May 12 2000
From The Space Library
The board appointed to investigate the mishap that had damaged the High Energy Solar Spectroscopic Imager (HESSI) spacecraft in preflight testing announced its findings. The investigators had discovered that the computer controlling the vibration device had sensed an abnormally high level of static friction and had responded by delivering approximately 10 times the exertion of gravity suitable for the test. A slight misalignment of the shaker mechanism had proved just enough to throw off the preflight testing. The board had determined that the accident had been avoidable. Routine maintenance and a pretest of the testing device itself would have caught the problem before any damage had occurred. NASA planned for the HESSI satellite to undergo repairs at the University of California at Berkeley.

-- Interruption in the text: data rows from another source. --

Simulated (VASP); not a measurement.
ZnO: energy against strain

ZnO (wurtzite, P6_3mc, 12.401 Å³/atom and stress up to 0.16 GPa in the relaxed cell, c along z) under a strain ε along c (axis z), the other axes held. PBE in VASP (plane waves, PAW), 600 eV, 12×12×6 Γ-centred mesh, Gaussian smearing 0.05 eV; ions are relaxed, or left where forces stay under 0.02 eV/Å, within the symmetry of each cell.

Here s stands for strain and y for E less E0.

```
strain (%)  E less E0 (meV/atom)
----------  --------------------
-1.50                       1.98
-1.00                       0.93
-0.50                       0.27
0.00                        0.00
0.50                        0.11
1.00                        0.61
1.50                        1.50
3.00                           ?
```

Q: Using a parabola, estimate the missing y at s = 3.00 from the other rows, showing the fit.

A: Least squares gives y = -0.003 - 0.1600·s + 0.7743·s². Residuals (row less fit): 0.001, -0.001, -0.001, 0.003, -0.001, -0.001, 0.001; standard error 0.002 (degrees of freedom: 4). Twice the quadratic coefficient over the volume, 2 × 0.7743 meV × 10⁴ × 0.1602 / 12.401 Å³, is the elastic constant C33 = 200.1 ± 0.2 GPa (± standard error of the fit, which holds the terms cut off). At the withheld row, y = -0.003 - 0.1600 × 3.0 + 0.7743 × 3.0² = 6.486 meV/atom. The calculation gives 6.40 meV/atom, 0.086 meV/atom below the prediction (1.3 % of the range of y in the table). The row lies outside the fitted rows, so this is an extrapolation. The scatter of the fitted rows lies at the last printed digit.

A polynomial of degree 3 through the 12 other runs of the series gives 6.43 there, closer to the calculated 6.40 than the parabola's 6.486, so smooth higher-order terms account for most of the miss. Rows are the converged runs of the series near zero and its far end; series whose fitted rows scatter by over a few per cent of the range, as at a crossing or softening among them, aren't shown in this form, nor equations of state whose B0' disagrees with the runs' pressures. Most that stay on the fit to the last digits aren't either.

Cosmonauts Sergei V. Zalyotin and Alexander Y. Kaleri conducted a 5-hour spacewalk to repair tiny cracks weakening the hull of the Mir space station. The cracks, the result of the June 1997 collision of a cargo craft with the station, had caused the module to lose air pressure steadily. The spacewalk was not the first attempt to solve the problem, but previous teams had been unable to locate the cracks. Zalyotin and Kaleri tested a new "cosmic version of super glue," designed to seal the fractures even in the harsh environment of space. The Russian Space Agency clarified that the cracks were not crippling to the space station, and that the crew could maintain acceptable levels of air pressure by manipulating oxygen outflow inside Mir. However, the agency hoped to solve the problem permanently, because Russia planned to use the aging space station for commercial purposes. The Netherlands-based MirCorp, which had committed nearly US$20 million to leasing Mir, observed the cosmonauts' activities, calling the mission the first privately funded spacewalk in history.